Emotional-speech analysis

Researchers at Dublin Institute of Technology’s Digital Media Centre are developing technology that recognises emotion conveyed in a person’s speech.

Researchers at Dublin Institute of Technology’s Digital Media Centre (DMC) are developing technology that recognises emotion conveyed in a person’s speech.

The DMC’s Emovere project aims to identify the most appropriate acoustic characteristics to use in emotional-speech analysis and investigate advanced machine learning techniques for the recognition of emotion in speech.

It is anticipated the technology could be used in applications as diverse as animation and automated telephone helplines.

Researchers Sarah Jane Delany and Charlie Cullen will spend four years processing recordings from volunteers who will verbally express emotions such as anger, sadness and elation.

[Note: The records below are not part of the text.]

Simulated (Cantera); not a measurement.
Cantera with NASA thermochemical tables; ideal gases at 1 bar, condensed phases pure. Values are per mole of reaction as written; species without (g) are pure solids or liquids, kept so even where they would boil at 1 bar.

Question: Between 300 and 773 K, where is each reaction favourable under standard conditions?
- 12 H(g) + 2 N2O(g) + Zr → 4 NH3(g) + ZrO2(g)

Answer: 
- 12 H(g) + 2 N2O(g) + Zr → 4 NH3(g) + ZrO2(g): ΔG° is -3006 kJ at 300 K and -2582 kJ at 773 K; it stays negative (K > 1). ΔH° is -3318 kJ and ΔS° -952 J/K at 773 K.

Cullen said they will focus on the shape and rhythm of the recordings’ acoustic signals through techniques inspired by music.

Their methods differ from other groups that have studied emotional speech recognition, he said. While others considered the shapes of signals, no one has yet developed a way to classify them.

‘We take an approach similar to what is done in music,’ he said. ‘We only take four points: the first, last, highest and lowest. That gives us the discreet shape for the speech track. We then compare several hundred of these shapes so we can delineate between different emotions.’

Cullen explained the group will classify the rhythm of a person’s voice using a patent-pending method known as vowel stress tagging framework.

‘When someone gets excited you get more clusters of vowels,’ he said. ‘We want to know the relative length between the vowels and the position of the vowels. What we’re trying to do there is effectively take the same kind of principles in music notation and use them for speech notation.’

Cullen and Delany hope this data will help them develop algorithms for emotion-recognition software.

Delany explained initial applications for the technology could be in animation. Their software could process the speech of digital animated character’s voice and match its movement to the emotion.

A prototype has been developed to demonstrate this, but Delany said applications for the technology could go well beyond animation.

‘In any sort of telephone help-desk scenario, if you had something monitoring the user’s voice, it could send alarms or triggers if something got heated,’ she added.

Siobhan Wagner